Controversy over new words and phrases

The hierarchy of the Roman Catholic Church did not approve of some of the words and phrases introduced by Tyndale, such as “overseer”, where the it would have understood as “bishop,” “elder” for “priest,” and “love” rather than “charity.” Tyndale, citing Erasmus, contended that the Greek New Testament did not support the traditional Roman Catholic readings. More controversially, Tyndale translated the Greek “ekklesia,” (literally “called out ones”[39]) as “congregation” rather than “Church.”[40] It has been asserted this translation choice “was a direct threat to the Church’s ancient—but so Tyndale here made clear, non-scriptural—claim to be the body of Christ on earth. To change these words was to strip the Church hierarchy of its pretensions to be Christ’s terrestrial representative, and to award this honour to individual worshipers who made up each congregation.”[40]

Contention from Roman Catholics came not only from real or perceived errors in translation but also a fear of the erosion of their social power if Christians could read the Bible in their own language. “The Pope’s dogma is bloody,” Tyndale wrote in his Obedience of a Christian Man.[41] Thomas More (since 1925 in the Catholic church, Saint Thomas More) commented that searching for errors in the Tyndale Bible was similar to searching for water in the sea, and charged Tyndale’s translation of Obedience of a Christian Man with having about a thousand falsely translated errors. Bishop Tunstall of London declared that there were upwards of 2,000 errors in Tyndale’s Bible, having already in 1523 denied Tyndale the permission required under the Constitutions of Oxford (1409), which were still in force, to translate the Bible into English.

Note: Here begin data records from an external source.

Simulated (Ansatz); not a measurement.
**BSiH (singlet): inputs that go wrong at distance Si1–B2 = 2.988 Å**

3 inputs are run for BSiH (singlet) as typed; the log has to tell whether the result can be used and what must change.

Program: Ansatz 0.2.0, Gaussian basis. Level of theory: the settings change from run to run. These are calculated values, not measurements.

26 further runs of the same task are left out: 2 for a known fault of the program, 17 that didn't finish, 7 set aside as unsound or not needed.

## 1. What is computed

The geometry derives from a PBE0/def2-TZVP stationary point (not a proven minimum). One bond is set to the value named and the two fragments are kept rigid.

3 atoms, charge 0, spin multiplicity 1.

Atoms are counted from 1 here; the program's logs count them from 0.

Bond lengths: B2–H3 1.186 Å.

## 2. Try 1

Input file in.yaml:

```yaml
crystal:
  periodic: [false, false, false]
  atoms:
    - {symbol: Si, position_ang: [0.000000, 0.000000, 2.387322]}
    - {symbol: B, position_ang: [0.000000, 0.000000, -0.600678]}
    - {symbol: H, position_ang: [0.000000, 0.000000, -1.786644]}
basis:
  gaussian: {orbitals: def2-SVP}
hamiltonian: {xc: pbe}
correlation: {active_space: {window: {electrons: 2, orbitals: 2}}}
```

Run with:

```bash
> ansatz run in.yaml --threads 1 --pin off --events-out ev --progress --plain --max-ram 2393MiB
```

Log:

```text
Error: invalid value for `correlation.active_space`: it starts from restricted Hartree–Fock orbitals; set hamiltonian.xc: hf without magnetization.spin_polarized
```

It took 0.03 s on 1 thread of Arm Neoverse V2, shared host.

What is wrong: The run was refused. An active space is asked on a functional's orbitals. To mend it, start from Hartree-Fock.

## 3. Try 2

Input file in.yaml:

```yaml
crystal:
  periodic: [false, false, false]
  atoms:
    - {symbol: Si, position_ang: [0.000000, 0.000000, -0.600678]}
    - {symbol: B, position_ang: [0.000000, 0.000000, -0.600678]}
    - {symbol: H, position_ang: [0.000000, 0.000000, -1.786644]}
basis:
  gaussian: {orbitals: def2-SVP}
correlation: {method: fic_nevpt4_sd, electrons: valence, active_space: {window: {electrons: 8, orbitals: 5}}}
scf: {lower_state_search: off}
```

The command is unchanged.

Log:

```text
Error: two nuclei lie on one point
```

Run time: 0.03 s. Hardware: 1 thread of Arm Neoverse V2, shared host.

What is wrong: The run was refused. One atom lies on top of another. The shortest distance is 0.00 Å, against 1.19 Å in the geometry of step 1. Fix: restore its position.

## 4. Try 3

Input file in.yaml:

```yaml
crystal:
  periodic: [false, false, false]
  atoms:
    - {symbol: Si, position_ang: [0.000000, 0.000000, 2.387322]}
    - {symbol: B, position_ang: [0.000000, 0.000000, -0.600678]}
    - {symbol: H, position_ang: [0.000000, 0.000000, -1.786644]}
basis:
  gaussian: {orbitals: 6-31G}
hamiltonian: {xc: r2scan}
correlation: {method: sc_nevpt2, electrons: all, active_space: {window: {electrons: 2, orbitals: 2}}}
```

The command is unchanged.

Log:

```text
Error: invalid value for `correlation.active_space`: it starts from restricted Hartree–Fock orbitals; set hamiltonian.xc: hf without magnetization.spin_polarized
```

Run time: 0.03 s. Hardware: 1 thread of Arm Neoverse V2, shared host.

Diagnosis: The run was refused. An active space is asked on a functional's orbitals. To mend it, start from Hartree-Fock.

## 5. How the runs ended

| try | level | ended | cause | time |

In response to allegations of inaccuracies in his translation in the New Testament, Tyndale in the Prologue to his 1525 translation wrote that he never intentionally altered or misrepresented any of the Bible in his translation, but that he had sought to “interpret the sense of the scripture and the meaning of the spirit.”[40]

While translating, Tyndale followed Erasmus‘ (1522) Greek edition of the New Testament. In his Preface to his 1534 New Testament (“WT unto the Reader”), he not only goes into some detail about the Greek tenses but also points out that there is often a Hebrew idiom underlying the Greek. The Tyndale Society adduces much further evidence to show that his translations were made directly from the original Hebrew and Greek sources he had at his disposal. For example, the Prolegomena in Mombert’s William Tyndale’s Five Books of Moses show that Tyndale’s Pentateuch is a translation of the Hebrew original. His translation also drew on Latin Vulgate and Luther’s 1521 September Testament.[40]

Of the first (1526) edition of Tyndale’s New Testament, only three copies survive. The only complete copy is part of the Bible Collection of Württembergische Landesbibliothek, Stuttgart. The copy of the British Library is almost complete, lacking only the title page and list of contents. Another rarity of Tyndale’s is the Pentateuch of which only nine remain.

Impact on the English Bible

The Bible in English

The translators of the Revised Standard Version in the 1940s noted that Tyndale’s translation inspired the great translations that followed, including the Great Bible of 1539, the Geneva Bible of 1560, the Bishops’ Bible of 1568, the Douay-Rheims Bible of 1582–1609, and the King James Version of 1611, of which the RSV translators noted: “It [the KJV] kept felicitous phrases and apt expressions, from whatever source, which had stood the test of public usage. It owed most, especially in the New Testament, to Tyndale”. Many scholars today believe that such is the case. Moynahan writes: “A complete analysis of the Authorised Version, known down the generations as “the AV” or “the King James” was made in 1998. It shows that Tyndale’s words account for 84% of the New Testament and for 75.8% of the Old Testament books that he translated.[42] Joan Bridgman makes the comment in the Contemporary Review that, “He [Tyndale] is the mainly unrecognised translator of the most influential book in the world. Although the Authorised King James Version is ostensibly the production of a learned committee of churchmen, it is mostly cribbed from Tyndale with some reworking of his translation.”[43]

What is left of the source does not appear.